Balthazar Johannes Vorster (13 December 1915 – 10 September 1983) was Prime Minister of South Africa from 13 September 1966 to 2 October 1978, succeeding Hendrik Verwoerd and preceding P.W. Botha; he also served as President from 10 October 1978 to 4 June 1979, interrupting Marais Viljoen's terms.
Biography[]
Balthazar Johannes Vorster was born in Uitenhage, South Africa on 13 December 1915. He studied at Stellenbosh, where he attended Hendrik Verwoerd's lectures on sociology. Active for the National Party from the 1930s, he became a lawyer and moved to Port Elizabeth, wher ehe became a leading party member and an activist for Afrikaner nationalism. A committed republican, he was interned for seventeen months for his opposition to the war effort from 1942 to 1943. He moved to Brakpan (Transvaal), but was not elected to Parliament until 1953, when he was also admitted to the Johannesburg bar. As Deputy Minister of Education, Arts, and Science from 1958, he handled Verwoerd's controversial extension of the University Education Act, which provided for racial segregation at university level. As Minister of Justice from 1961, he commended himself through his toughness in dealing with the unrest caused by the African National Congress, Pan-Africanist Congress, and the outlawed South African Communist Party in the wake of the Sharpeville massacre. Leading activists were placed under house arrest, and the Criminal Procedure Act allowed the detention of any person without trial for more than 180 days.

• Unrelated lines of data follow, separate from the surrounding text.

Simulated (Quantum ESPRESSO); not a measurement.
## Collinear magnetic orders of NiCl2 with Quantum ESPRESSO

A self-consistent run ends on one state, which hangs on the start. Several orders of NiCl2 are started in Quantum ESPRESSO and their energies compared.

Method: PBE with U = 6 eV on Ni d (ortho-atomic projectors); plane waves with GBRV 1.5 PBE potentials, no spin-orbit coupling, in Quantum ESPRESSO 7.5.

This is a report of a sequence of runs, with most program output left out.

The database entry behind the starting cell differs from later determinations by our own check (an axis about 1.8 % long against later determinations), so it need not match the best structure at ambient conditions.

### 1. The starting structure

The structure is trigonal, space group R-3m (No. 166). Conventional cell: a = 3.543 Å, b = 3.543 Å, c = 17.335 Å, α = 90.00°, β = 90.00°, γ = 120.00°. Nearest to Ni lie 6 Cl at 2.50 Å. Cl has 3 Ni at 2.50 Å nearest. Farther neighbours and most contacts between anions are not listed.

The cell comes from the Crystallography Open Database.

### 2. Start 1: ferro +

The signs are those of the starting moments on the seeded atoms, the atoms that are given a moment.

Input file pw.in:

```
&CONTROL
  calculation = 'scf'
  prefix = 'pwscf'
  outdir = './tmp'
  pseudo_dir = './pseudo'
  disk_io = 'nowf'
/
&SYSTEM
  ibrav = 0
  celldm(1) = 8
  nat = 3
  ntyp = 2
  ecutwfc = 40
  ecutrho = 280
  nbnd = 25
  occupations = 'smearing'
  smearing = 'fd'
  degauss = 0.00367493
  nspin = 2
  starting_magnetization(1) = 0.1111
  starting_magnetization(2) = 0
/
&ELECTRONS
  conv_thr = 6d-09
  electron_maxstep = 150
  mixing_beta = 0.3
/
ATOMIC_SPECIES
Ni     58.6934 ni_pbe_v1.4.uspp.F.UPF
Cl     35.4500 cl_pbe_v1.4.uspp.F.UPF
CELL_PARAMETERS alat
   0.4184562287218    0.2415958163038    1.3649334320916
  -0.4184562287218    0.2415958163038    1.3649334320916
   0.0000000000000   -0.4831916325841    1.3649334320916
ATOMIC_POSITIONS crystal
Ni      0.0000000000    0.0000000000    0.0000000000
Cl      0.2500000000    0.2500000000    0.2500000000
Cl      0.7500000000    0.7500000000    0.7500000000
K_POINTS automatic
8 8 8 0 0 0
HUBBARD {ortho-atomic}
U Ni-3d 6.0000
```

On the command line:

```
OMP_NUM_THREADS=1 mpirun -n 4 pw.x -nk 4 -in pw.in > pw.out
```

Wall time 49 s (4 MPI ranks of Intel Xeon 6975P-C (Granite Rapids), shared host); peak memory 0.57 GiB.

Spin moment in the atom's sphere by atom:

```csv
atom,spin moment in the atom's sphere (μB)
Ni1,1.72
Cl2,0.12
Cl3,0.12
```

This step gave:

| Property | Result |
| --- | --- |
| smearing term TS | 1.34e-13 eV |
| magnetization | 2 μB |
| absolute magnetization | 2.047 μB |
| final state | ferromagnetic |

More pragmatic than his predecessor, Verwoerd, he was the first South African Prime Minister (apart from Jan Smuts, 1943-8) to allow a relaxation of apartheid, however moderate, through the discouragement of "petty apartheid". In consequence, he allowed sports competitions between teams of different races, and eventually also allowed mixed-race teams. Gradually, a small number of restaurants and other public amenities for other races opened up in White areas. However, as the Soweto riots of 1976 showed, his attempts to improve race relations failed owing to his unwillingness to change the essence of apartheid, racial segregation. He sought to overcome the country's increasing isolation through improving relations with its African neighbors and the UN in general, e.g. by accepting the international status of South-West Africa (Namibia). The South African military intervention in Angola from 1975 foiled any international sympathy South Africa might have gained from this. Ill health forced him to retire in 1978 and accept the ceremonial post of President. He was forced to resign from the presidency after eight months in office owing to his former involvement in alleged irregularities in the Department of Information, and he died in 1983 at the age of 67.